"I'd like you to meet my friend, John Jones. And this here is John's wife."
Hello? I didn't get that. Is there a man with brain so numb that he'd make such an introduction today? Yet that's how the field guides present songbirds to us.
"Behold, this resplendent organism is a vermilion flycatcher. And this dingy creature skulking in the background is the female."
The compilers of guides are generally quite civilized people (ah, there! Kenn), but woefully constrained by the results of evolution. And so it goes: scarlet tanager, black-throated blue warbler, rose-breasted grosbeak-the colorful male reaps the nomenclatural glory.
Yet, in the naming game, alternatives seldom cover all bases, either. Nashville warbler, Philadelphia vireo? They don't make much sense, often being based on the place where an unfortunate individual met his fate at the hands of an old-time, gun-toting collector and became a "type specimen." In such cases, a different sort of chauvinism prevails. Alexander Skutch, the expatriate Baltimorean who first illuminated Central American birdlife for science, pointed out that a more appropriate name for the Tennessee warbler would be "coffee warbler;" after all, this species spends more of its life in the neotropics frequenting shade trees on coffee plantations than during its brief breeding season in North America.
Harris' sparrow, Townsend's solitaire? They take their names from old-time, gun-toting collectors or some pal of theirs, most likely of the masculine gender.

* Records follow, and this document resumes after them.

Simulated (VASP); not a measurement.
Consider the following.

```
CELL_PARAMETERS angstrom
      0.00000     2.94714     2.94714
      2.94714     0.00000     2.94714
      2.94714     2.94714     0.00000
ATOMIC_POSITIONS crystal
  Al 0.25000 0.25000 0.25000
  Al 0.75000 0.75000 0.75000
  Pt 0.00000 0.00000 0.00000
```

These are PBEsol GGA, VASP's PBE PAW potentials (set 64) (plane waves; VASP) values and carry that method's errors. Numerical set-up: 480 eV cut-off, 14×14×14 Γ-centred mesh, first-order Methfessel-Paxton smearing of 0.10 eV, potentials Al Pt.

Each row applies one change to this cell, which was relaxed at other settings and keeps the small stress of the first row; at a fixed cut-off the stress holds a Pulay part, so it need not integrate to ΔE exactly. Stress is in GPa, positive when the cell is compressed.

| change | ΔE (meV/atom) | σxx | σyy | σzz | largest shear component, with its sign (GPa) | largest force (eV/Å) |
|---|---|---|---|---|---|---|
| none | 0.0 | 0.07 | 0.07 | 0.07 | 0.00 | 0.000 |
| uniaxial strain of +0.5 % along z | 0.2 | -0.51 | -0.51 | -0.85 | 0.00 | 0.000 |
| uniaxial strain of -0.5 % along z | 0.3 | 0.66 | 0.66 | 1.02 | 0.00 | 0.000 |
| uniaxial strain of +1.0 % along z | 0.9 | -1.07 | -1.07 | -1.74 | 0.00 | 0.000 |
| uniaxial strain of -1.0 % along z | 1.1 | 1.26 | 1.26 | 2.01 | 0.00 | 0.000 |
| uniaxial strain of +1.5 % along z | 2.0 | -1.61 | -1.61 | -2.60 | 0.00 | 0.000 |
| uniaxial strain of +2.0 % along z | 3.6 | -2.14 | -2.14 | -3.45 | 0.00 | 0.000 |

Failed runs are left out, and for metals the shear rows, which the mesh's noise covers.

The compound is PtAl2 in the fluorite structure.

But for me there's a silver lining. Given a simple book about birds as a child, I looked out a window and saw a black bird with red on its wings. I dutifully turned the pages until I came to "Red-winged Blackbird." So, I had reached my first milestone in ornithology by putting a name to a bird. It may have been some years later that I discovered his mate looked diferent, but at least I was on my way to becoming a birder.